Under the Proposed Advisory Agreement these items are not provided;
rather, they are provided under the Administration Agreement with
Eaton Vance which will become operative if Proposal 1 is approved. 
Second, in executing portfolio transactions Wellington must use its
best efforts to obtain the best net results and in doing so
Wellington may obtain research, analysis, advise and similar
services from broker-dealer firms.  Under the Proposed Advisory
Agreement, Eaton Vance must use its best efforts to seek to execute
security transactions at advantageous prices and at reasonably
competitive commission rates.  Eaton Vance may pay broker-dealers
providing brokerage and research services commissions in excess of
what others would have charged if the commission is reasonable in
relation to the value of services provided.  To the extent
permitted by applicable law, Eaton Vance may also consider as a
factor in broker-dealer selection whether the broker-dealer has
sold or is selling shares of any investment company sponsored by
Eaton Vance or its affiliates.  Finally, Wellington is paid an
investment advisory fee of .30% of the Fund's average weekly net
assets.  This fee is reduced if the annualized expenses of the Fund
(other than expenses attributable solely to the offering or
existence of any preferred shares) exceed, .90% of the average net
assets of the Fund attributable to the Common Shares.  The amount
of any reduction shall be equal to the lesser of $30,000 or the
product of excess expenses and a fraction, the numerator of which
is $30,000 and the denominator of which is $76,000 (assuming
expense reduction arrangements are in effect with certain other
service providers).  Pursuant to arrangements between the Fund and
Wellington subsequent to the date of the Current Advisory
Agreement, the forgoing expense reduction limit of $30,0000 was
increased to $41,000.  Under the Proposed Advisory Agreement, Eaton
Vance will receive 0.35% annually of the average daily net assets
of the Fund.  Eaton Vance has agreed to a fee reduction in its
Administration Agreement discussed below.

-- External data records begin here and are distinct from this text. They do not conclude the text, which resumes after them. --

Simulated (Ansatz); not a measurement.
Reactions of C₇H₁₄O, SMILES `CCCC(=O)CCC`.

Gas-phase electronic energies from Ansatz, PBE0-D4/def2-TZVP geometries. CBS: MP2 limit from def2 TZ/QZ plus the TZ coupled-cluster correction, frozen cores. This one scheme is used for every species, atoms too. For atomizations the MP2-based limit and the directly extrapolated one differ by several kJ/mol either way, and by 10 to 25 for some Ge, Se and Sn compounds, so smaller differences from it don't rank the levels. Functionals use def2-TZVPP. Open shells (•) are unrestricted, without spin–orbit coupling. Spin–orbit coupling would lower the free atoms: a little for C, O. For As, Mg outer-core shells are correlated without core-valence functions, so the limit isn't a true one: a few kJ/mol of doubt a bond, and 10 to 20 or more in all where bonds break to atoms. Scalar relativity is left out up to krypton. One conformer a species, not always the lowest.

           Additional Benefits of the Proposal to Eaton Vance.  If the
Proposed Advisory Agreement is approved, then in addition to
receipt of advisory fees, Eaton Vance may obtain other benefits
from its relationship to the Fund.  In an effort to reduce costs,
the Trustees of the Fund will replace State Street Bank and Trust
Company, custodian and transfer agent of the Fund, with Investors
Bank & Trust Company ("IBT"), if this Proposal is approved.  Until
November 13, 1995, EVC owned 77.3% of the stock of IBT.  On
November 13, such stock was distributed to the shareholders of EVC
in a tax-free transaction in conjunction with a public offering of
IBT stock.  Mr. Clay, a director of EVC, owns approximately 13% of
the stock of IBT and other individuals at Eaton Vance received IBT
stock as a result of their ownership of EVC stock in the above
transaction.  Under the 1940 Act, however, the Fund and IBT are not
considered affiliated persons.

           The Trustees have also approved an Administration Agreement
with Eaton Vance, effective with implementation of the Proposed
Advisory Agreement.  Under this agreement, Eaton Vance will manage
and administer the Fund's business affairs and, in connection
therewith, furnish for the use of the Fund office space and all
necessary office facilities, equipment and personnel for
administering the affairs of the Fund.  As compensation, Eaton
Vance will receive a fee equivalent to 0.15% annually of the
average daily net assets of the Fund.  (Net assets includes the
value of assets attributable to both the Common Shares and the APS
outstanding.)  Eaton Vance will, from time to time, waive all or a
part of such fee so that the annual normal operating expenses of
the Fund shall not exceed 1.00% of its average daily net assets for
the year ending December 31, 1996, 0.95% for the year ending
December 31, 1997 or 0.95% for the year ending December 31, 1998;
provided that in no event shall Eaton Vance be obligated to
reimburse the Fund for any amount in excess of its fee.  The
Administration Agreement has the same duration and termination
provisions as the Proposed Advisory Agreement.  The Trustees
anticipate that the Administration Agreement will reduce overall
expenses to the Fund because certain legal, accounting and
administration services will no longer be required to be furnished
by outside service providers.  Shareholder approval of the
Administration Agreement is not required under the 1940 Act.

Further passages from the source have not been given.